Attacking civilians is a war crime when it is done deliberately or recklessly. When conducted in a widespread or systematic manner, such attacks may amount to crimes against humanity.
Russia denies targeting civilians, saying it only strikes “terrorist targets” in Idlib.
Syrian President Bashar al-Assad and Mr Putin are both potentially criminally liable for war crimes as the respective commanders-in-chief of the Syrian and Russian armed forces, HRW said.
The report names eight other senior Syrian and Russian civilian and military officials who may also be culpable under the doctrine of command responsibility, which holds leaders accountable if they knew or should have known about violations and failed to take action to stop them or punish those responsible.
“Governments should consider unilateral targeted sanctions against those senior officials and commanders credibly implicated in abuses,” HRW said, noting that Russia’s veto at the UN Security Council prevented referrals to the International Criminal Court.
While previous reports have accused Russian and Syrian government forces of targeting civilians, HRW is the first to explicitly argue for command responsibility for the Russian leader.
“This report lays out how intimately involved the Russian military is in Syria's military operations in Idlib, and that goes all the way up to the Russian commander-in-chief, Vladimir Putin,” said report author and senior HRW researcher Belkis Wille.
Russia and Syrian military strategy appeared to target civilian infrastructure in order to force the displacement of populations, so that the Syrian army could “simply walk into an area and retake it without there being anyone left there,” Ms Wille said.
In March, the Independent International Commission of Inquiry on Syria published a report implicating Russia in unlawful attacks on civilian infrastructure, saying they likely amounted to war crimes, including that of forcible transfer.

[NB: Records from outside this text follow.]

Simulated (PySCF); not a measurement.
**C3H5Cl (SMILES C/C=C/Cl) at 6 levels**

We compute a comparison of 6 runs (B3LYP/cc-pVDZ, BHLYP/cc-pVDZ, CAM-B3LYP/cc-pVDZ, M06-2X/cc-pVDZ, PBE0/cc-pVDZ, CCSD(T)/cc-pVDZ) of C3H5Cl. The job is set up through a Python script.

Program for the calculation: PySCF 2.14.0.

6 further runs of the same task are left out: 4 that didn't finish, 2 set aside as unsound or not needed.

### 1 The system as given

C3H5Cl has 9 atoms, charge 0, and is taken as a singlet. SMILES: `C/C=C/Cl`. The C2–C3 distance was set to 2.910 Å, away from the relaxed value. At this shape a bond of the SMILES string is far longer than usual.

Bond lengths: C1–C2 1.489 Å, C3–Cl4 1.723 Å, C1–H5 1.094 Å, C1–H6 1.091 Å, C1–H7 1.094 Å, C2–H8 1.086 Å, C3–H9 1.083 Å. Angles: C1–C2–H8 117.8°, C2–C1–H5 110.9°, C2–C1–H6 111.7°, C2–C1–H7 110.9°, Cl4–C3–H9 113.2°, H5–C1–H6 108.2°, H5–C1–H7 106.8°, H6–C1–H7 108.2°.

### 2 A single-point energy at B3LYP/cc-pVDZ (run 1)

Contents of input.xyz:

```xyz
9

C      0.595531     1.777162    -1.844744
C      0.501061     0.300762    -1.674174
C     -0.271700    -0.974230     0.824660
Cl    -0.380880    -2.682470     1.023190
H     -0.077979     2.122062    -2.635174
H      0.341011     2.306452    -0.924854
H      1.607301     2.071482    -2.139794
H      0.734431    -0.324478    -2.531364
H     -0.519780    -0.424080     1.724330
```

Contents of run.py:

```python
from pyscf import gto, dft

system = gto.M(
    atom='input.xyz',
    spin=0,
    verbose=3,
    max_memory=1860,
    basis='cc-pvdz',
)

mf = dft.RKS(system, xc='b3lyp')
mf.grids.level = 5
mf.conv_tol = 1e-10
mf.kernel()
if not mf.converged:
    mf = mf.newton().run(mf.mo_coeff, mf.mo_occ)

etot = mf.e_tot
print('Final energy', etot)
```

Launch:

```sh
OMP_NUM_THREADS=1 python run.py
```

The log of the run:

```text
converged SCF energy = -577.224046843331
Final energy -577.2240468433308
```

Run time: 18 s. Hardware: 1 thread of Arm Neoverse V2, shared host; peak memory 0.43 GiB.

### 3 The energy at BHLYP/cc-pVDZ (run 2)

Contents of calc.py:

The Commission of Inquiry was established in 2011 by the UN Human Rights Council, a body at which Russia failed to win a seat in 2016, partly due to outrage over the bombing of civilian areas in Syria.
On Tuesday, Russia won an uncontested seat on the council for the next three years.
“Had there been a competitive slate, perhaps Russia would have met with an unpleasant outcome,” said Ms Wille, noting that Saudi Arabia’s bid to win a place on the 47-seat body failed amid concerns over its own human rights record.
Since war broke out in 2011, fighting in Syria has killed over 400,000 people.
After losing control over much of the country early on in the war, President Assad has since regained the upper hand with Russian and Iranian support.
Idlib is the last major rebel bastion and is now home to some three million people, many of whom were displaced by fighting elsewhere in the country.
The UN estimates that nearly 1.4 million people were displaced during the Idlib offensive and that over 300 towns and villages were depopulated as a result of attacks by Russian and Syrian government forces.
Since March the ceasefire has mostly held, though Mr Assad has vowed to recapture the whole country.